For her new exhibition, the French artist invites exhibition visitors to bury their secrets in the Provençal woods

Sophie Calle has considered death an affectionate bedfellow for as long as she has been telling stories – which is to say, all of her life, give or take a few years. Now 64 years old, the French artist has become synonymous with the kind of powerful and yet utterly uncategorisable work that burrows its way into your memory, mingling with your thoughts and ideas and nudging its way into the forefront of your mind for years after you see it. She straddles photography, writing, installation and performance, tapping into intimacy, humanity, fear and human kindness. She has made work for the Freud Museum, and for Eiffel Tower. And her newest effort is based graveside, at contemporary art destination Château la Coste in southeastern France.

La Girafe, 2012

When my mother died I bought a taxidermied giraffe. I named it after my mother and hung it up in my studio. Monique looks down at me with sadness and irony.

DEAD END is a three-part exhibition, but its name is drawn from a piece which doubles up as an installation and a site for performance, buried deep at a dead end in the Provençal woods. There, Calle is inviting visitors to the exhibition to tell a secret – to fill the grave with secrets, in fact – through a letterbox-like slot in the gravestones. This is not her first grave: she has made them previously in New York and Rome – but shown alongside her series dedicated to books, her black and white photographs of tombstones, and a series, Douleur Exquise, dedicated to the most painful moment of both her own and her friends’ and acquaintances’ lives, its impact is magnified. Duly captivated, we asked Calle a few questions about this most recent exhibition.

My mother, my cat, my father, in that order, 2017

My parents each took three months to die. Three months: time for the last gestures of love, time to become an orphan. But not the endless, grinding time of agony and despair, of seeing my flamboyant mother and my impeccable father fall from their heights. A week before she died, my mother refused to see an unwelcome visitor: “Tell him I’m dead!” On the Tuesday before he died, my father complained: “I’d like to go to that new place. We’re losing time. Let’s set a date, we keep delaying, delaying!”

They died just in time, both of them: alive to the end.

I forgot to cut a lock of their hair, and that’s not like me. When my cat died, I saved a tuft of his fur. Florence was relieved: “I’m glad to see that you still distinguish between humans and animals.”

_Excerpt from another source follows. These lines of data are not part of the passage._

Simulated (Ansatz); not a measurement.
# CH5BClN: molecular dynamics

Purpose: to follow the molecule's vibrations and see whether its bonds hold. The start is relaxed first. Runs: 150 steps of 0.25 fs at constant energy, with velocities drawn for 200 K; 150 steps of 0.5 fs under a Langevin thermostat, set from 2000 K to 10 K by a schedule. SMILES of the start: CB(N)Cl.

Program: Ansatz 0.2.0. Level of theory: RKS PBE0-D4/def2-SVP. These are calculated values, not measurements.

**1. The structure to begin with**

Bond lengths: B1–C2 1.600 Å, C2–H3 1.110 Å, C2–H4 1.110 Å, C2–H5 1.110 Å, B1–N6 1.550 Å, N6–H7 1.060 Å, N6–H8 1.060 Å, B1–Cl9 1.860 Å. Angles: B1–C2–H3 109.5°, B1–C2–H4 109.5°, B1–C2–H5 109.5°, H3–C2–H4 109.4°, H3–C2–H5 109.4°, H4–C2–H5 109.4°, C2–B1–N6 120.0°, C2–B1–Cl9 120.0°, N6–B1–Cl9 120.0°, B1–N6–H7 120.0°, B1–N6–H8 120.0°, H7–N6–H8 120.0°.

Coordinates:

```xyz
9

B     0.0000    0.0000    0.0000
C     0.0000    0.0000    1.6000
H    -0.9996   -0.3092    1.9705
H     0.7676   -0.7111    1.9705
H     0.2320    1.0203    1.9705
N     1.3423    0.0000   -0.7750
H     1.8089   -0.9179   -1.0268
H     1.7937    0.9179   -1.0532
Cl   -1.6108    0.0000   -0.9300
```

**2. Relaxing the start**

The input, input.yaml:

AnOther: What was your experience like walking around the Provençal woods?

Sophie Calle: I searched for a remote area. I wasn’t going to install a grave next to the cafeteria or the restroom. The place I chose was an old Roman road, now a dead end. Perfect terminology for that project.

A: How do you feel now when you think about death? Are you still at ease with it? 

SC: See my work, make your own conclusions.

A: Do you believe in ghosts?

SC: Which ghosts? The ones of the people I lost? My memories? It is not a matter of belief… I live with them. 

A: What does your studio look like? Do you ever allow people inside it? 

SC: I have no studio and no assistant. I write in my bed. I don’t allow ‘people’ inside it…

A: Do you agree with the assertion that all art is simply about sex and death?

SC: No.

A: What do you do when you’re feeling uninspired? 

SC: I am not impatient anymore. I wait.

A: In the Spring/Summer 2003 issue of AnOther Magazine, you described yourself as an ‘incurable romantic’. Is this still the case?

SC: I am older now, taking some distance with this romantic part of myself.

A: What do you hope people will take away from the exhibition? 

SC: Emotions.

Souris, 2017

Fabio kissed him. Camille whispered her song, She Was, into his ear. Florence stroked him. Anne put him to sleep. He died. Maurice dug a hole in the garden. I laid Souris in a little white model coffin, the kind travelling sales reps would use before the advent of photography. Too small. His back paws were sticking out. Yves buried him. Serena planted daffodils around his grave.

I received a message on my phone: Sophie, I am sorry about your cat. Could you ask Camille to pick up some vegetables maybe leeks or turnips if she sees any? Kisses.

Sophie Calle, DEAD END, runs until August 15, 2018 at Château la Coste, France.